CITATION: Carpeit Limited Partnership v. Graff, 2016 ONSC 6977
DIVISIONAL COURT FILE NO.: 477/15
LTB No.: TSL-65444-15 DATE: 20161109
ONTARIO SUPERIOR COURT OF JUSTICE DIVISIONAL COURT
DAMBROT, RADY and THORBURN JJ.
BETWEEN:
CARPEIT LIMITED PARTNERSHIP Appellant
– and –
MARIE GRAFF Respondent
David D. Strashin, for the Appellant
Marie Graff, acting in person
HEARD at Toronto: November 9, 2016
DAMBROT J. (Orally)
[1] Marie Graff appeals from a decision of the Landlord and Tenant Board dated September 8, 2015, ordering the termination of her tenancy and her eviction on account of her non-payment of arrears. At the hearing, she explained the reasons for the arrears, and expressed an intention to pay them as soon as she was able to.
[2] Near the end of the hearing, the member said that she accepted that the appellant was sincere in wanting to save the tenancy, and indicated that she would impose something more than the “standard” eleven day order for eviction. The effect of such an order is that if a tenant pays the arrears within the eleven day period, or whatever longer period is ordered, the tenancy is not terminated and the eviction order becomes void.
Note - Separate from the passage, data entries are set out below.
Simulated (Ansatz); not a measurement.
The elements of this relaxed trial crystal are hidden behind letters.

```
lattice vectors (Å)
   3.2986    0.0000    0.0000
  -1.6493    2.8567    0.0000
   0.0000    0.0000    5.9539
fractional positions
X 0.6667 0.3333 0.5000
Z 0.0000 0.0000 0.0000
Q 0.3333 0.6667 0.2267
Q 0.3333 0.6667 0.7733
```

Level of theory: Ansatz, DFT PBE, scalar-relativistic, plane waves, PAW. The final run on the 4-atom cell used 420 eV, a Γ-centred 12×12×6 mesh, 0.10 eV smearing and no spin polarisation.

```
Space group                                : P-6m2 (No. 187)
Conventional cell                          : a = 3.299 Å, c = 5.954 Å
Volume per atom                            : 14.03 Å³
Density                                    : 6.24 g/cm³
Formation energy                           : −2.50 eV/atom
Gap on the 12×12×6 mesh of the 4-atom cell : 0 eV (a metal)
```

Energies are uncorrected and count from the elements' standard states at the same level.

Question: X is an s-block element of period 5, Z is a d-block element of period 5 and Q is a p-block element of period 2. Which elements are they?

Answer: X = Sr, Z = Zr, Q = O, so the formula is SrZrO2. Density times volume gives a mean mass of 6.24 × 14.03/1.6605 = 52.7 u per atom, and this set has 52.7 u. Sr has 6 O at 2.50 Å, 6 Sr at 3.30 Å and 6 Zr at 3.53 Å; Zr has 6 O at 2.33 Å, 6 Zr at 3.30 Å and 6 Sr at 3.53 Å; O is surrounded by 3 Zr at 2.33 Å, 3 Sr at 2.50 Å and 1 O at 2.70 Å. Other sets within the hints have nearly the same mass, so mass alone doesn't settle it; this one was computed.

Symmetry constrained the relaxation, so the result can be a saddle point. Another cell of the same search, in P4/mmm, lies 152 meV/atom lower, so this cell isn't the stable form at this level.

[3] Despite having told the appellant that she would impose something more than the “standard” eleven day order for eviction, the member released a written order a few days after the hearing in which she did in fact impose a standard order.
[4] The appellant requested a review of the order. Her request was denied by another member of the Board on September 22, 2015. This member did not find that the imposition of an eleven day order was a serious error.
[5] The appellant then brought this appeal to the Divisional Court. By sometime in March, 2016, she had paid the arrears in full and the order for termination of her tenancy and eviction became void.
[6] Ultimately, notice was given by the Registrar to Ms. Graff, pursuant to r. 2.1.01(3) of the Rules of Civil Procedure, R.R.O. 1990, Reg. 194, that the court was considering making an order dismissing her appeal on the basis that the proceeding appeared to be frivolous, vexatious or otherwise an abuse of the process of the court, specifically because it was moot.
[7] On September 27, 2016, Ms. Graff filed a short response, in which she asserted that she should be entitled to the costs of her appeal.
[8] On October 3, 2016, Nordheimer J. stated that he could not conclude that the appellant’s desire to make submissions on costs was frivolous, vexatious or an abuse of the court’s process. As a result, he directed the listing of this appeal, but ordered that “the only issue to be addressed before this court on this matter is the proper disposition of the costs of the appeal. No other issues may be raised before the court in respect to this file.” (See 2016 ONSC 6173.)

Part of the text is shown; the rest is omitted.